Adding Scrapers¶

The Gnosis Analytics platform ingests data from multiple external sources beyond the blockchain itself. This guide covers how to add new data scrapers, crawlers, and external data sources that feed into the ClickHouse data warehouse.

Types of Scrapers¶

Type	Description	Examples
External API scrapers	Fetch data from third-party REST APIs	Ember (energy data), ProbeLab (network metrics), Dune Analytics
Blockchain data indexers	Extract on-chain data from nodes	cryo-indexer (EL), beacon-indexer (CL)
Network crawlers	Discover and monitor P2P network peers	nebula (DHT crawler), ip-crawler (geolocation)

Architecture¶

All scrapers follow the same high-level pattern: fetch data from an external source, transform it into a ClickHouse-compatible format, and load it into the appropriate database.

flowchart LR
    subgraph Source["Data Source"]
        API[External API]
        FILE[File / S3]
        NODE[Blockchain Node]
        NET[P2P Network]
    end
    subgraph Scraper["Scraper / Indexer"]
        FETCH[Fetch / Crawl]
        TRANSFORM[Transform]
        OUTPUT[Output: CSV / Parquet / Direct Insert]
    end
    subgraph Load["Data Loading"]
        CR[click-runner]
        DIRECT[Direct ClickHouse Insert]
    end
    subgraph Storage["ClickHouse Cloud"]
        DB[(Target Database)]
    end
    API --> FETCH
    FILE --> FETCH
    NODE --> FETCH
    NET --> FETCH
    FETCH --> TRANSFORM
    TRANSFORM --> OUTPUT
    OUTPUT --> CR
    OUTPUT --> DIRECT
    CR --> DB
    DIRECT --> DB

Using click-runner¶

For most external data sources, click-runner is the recommended ingestion tool. It handles ClickHouse table creation, data loading, and provides three ingestion modes.

click-runner Modes¶

Query ModeCSV ModeParquet Mode

Executes arbitrary SQL files against ClickHouse. Use for administrative tasks, schema migrations, and custom SQL-based transformations.

python run_queries.py --ingestor=query \
  --queries=queries/my_source/setup.sql,queries/my_source/transform.sql

Imports data from CSV files using ClickHouse's built-in URL engine. The workflow involves SQL files for table creation, data insertion, and optional optimization.
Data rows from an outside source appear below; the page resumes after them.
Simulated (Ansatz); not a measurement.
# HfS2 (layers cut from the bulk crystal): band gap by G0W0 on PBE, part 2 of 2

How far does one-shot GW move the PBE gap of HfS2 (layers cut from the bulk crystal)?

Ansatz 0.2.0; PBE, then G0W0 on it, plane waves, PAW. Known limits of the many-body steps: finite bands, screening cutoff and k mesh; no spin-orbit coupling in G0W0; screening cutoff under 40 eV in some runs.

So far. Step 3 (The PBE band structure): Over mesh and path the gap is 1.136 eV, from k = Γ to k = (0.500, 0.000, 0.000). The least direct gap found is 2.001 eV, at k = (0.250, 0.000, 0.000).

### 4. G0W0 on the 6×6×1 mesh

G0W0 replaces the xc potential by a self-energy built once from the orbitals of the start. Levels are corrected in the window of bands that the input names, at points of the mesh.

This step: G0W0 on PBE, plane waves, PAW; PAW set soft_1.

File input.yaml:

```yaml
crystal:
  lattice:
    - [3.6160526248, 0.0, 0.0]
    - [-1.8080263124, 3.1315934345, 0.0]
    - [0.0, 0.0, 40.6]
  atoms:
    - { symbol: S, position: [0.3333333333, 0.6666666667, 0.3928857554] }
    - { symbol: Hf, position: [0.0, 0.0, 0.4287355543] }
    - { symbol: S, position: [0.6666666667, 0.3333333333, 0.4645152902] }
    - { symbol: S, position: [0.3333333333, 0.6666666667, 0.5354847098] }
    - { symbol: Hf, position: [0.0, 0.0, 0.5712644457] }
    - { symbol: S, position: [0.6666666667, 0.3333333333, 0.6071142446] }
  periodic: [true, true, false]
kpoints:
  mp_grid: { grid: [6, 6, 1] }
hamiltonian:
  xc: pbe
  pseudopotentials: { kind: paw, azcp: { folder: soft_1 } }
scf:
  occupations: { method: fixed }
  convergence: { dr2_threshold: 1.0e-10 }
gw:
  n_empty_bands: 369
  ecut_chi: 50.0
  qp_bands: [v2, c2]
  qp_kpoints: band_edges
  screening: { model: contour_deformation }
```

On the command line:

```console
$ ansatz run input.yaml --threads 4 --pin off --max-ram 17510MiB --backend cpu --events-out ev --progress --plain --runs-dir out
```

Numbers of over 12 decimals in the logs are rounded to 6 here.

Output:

python run_queries.py --ingestor=csv \
  --create-table-sql=queries/my_source/create_table.sql \
  --insert-sql=queries/my_source/insert_data.sql \
  --optimize-sql=queries/my_source/optimize.sql

Imports data from Parquet files stored in S3 buckets. Supports three sub-modes:

latest -- Import only the most recent file
date -- Import a file for a specific date
all -- Import all available files

python run_queries.py --ingestor=parquet \
  --create-table-sql=queries/my_source/create_table.sql \
  --s3-path=assets/my_data/{{DATE}}.parquet \
  --table-name=crawlers_data.my_source_data \
  --mode=latest

Workflow: Adding an External API Scraper¶

This walkthrough adds a new scraper that fetches data from an external REST API, saves it as CSV or Parquet, and loads it into ClickHouse via click-runner.

Step 1: Create the Scraper Script¶

Write a Python script that fetches data from the external API and saves it in a ClickHouse-compatible format.

# scrapers/my_source/fetch_data.py
import requests
import csv
from datetime import datetime

API_URL = "https://api.example.com/v1/metrics"

def fetch_and_save():
    response = requests.get(API_URL, timeout=30)
    response.raise_for_status()
    data = response.json()

    output_path = f"/data/my_source_{datetime.utcnow().strftime('%Y-%m-%d')}.csv"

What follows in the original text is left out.